Lone Voice No Longer, Japan Gadfly Catches On
By HOWARD W. FRENCH
New York Times
June 18, 2000

TOKYO, June 17 -- Crowds build ever so slowly around Zensaku Sakurai, a sidewalk crusader who berates Japan's leaders for what he calls their arrogance, corruption and failure to serve the needs of real people.

Political apathy has long been the norm in this country.

But with Mr. Sakurai's followers brandishing political banners and charts that purport to track the failings of members of Parliament, people stop one by one to listen these days.

Many nod in approval or even volunteer to join the movement. But in a country where direct criticism of others -- even public figures -- strikes an uncomfortable chord, there are always one or two people who jeer him and denounce what he is doing as "un-Japanese."

The hecklers are not the only people jarred by Mr. Sakurai's movement, known as the Rakusen Undo, or blacklist campaign, the most successful of several grass-roots movements that are catching fire here.

Members of the governing party and its coalition partners, who are already on the defensive as hotly contested national elections scheduled for June 25 draw near, have shown their anxiety by crying foul.

"Movements like these are not democratic," Muneo Suzuki, campaign director of the Liberal Democratic Party, which has governed Japan for 43 of the last 45 years, told the daily Asahi Shimbun. "There is a fear that opposition candidates may take advantage of this campaign. Their criteria are not clear, and it is not appropriate for the media to report about it."

Its aim is to encourage people to vote against politicians who receive low ratings from the movement. The unlikely figure at the center of the campaign, Mr. Sakurai, is a lifelong, but until now mostly solitary, activist who operates from the kitchen in his modest suburban home.

"As a people, the Japanese are deeply reluctant to criticize others, and always mindful of harmony, we never want to stick out," said the salt-and-pepper-haired 65-year-old retired insurance company employee. "In general that means that people don't express their thoughts," he said, "especially in politics. The result is a perpetuation of the status quo."

If that were not enough, over the years the government has created rules that seem intended to stifle insurgencies by reformists. Independent candidates, for example, are sharply limited in the number of campaign posters they are allowed to put up.

Recently the government outlawed partisan campaigning on the Internet. And there is already talk about sharply limiting, or even barring, movements like the blacklist campaign.

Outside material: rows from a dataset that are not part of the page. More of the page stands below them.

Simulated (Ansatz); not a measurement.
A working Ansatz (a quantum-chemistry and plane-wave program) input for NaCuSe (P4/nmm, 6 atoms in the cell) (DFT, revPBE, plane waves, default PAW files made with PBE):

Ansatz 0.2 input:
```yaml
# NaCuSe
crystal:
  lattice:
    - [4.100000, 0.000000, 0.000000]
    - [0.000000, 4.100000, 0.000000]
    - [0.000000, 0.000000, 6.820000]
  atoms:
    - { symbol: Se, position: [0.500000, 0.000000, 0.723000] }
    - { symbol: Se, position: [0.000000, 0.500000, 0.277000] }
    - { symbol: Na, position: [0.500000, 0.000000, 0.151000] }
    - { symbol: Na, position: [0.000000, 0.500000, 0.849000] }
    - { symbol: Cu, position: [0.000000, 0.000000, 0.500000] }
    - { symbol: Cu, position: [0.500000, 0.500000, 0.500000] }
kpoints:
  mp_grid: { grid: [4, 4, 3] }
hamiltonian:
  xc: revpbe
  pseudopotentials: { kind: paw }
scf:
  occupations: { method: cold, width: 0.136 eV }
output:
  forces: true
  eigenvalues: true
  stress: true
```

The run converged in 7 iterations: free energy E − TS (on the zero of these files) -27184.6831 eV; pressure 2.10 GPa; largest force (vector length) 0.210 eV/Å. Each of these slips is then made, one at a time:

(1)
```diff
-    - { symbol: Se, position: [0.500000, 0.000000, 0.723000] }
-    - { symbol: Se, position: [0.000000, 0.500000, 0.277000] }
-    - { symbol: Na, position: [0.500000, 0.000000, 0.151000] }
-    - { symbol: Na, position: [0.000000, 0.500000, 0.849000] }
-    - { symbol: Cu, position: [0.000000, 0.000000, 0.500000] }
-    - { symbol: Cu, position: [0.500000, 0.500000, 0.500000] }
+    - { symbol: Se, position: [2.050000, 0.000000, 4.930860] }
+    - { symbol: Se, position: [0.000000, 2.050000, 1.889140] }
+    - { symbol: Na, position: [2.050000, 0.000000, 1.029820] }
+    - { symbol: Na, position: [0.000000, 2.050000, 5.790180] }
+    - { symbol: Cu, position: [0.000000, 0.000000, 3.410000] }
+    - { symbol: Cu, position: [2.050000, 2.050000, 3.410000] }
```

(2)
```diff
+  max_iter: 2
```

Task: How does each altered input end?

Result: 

Mr. Sakurai cut his teeth in dissent in the loneliest of ways, taking the leaders of the Liberal Democratic Party to task for corrupt schemes like the Lockheed scandal, a defense contract kickback scheme in the early 1980's. He has also long railed against what he sees as the party's gradual encroachment on the Constitution.

How his movement has gained steam, finally, is an illustration of the unpredictable nature of political cross-fertilization brought about by technology, particularly the Internet.

South Korea's far more vibrant civil society successfully introduced the theme of fighting corruption in politics into the most recent legislative elections with a similar blacklist movement. More than 50 politicians who were targets of the campaign were defeated at the polls.

Mr. Sakurai is unabashed in acknowledging that he is imitating the South Korean effort. He says he more or less copied wholesale the South Korean

model of using the Internet to generate voter complaints about politicians in the interest of barring the worst of them from re-election.

"We may not be as successful as the Koreans," Mr. Sakurai said. "But they showed us how to trigger something."

He seems to be attracting interest. There have been well over 100,000 hits on the blacklist campaign's Web site, a very high number for Japan.

And the group has been inundated with complaints about politicians. There are so many volunteers these days that Mr. Sakurai said he no longer recognizes all of them.

The change comes after Japan's years of economic drift and a string of blunders by the new prime minister, Yoshiro Mori.

"For such a long time the Japanese people have been prohibited from thinking for themselves," Mr. Sakurai said. "This is the legacy of the prewar imperial system in which people were trained merely to accept and not to ask questions. I feared that we were going back to that system. The purpose of our campaign is to make the voters realize that they possess our sovereignty."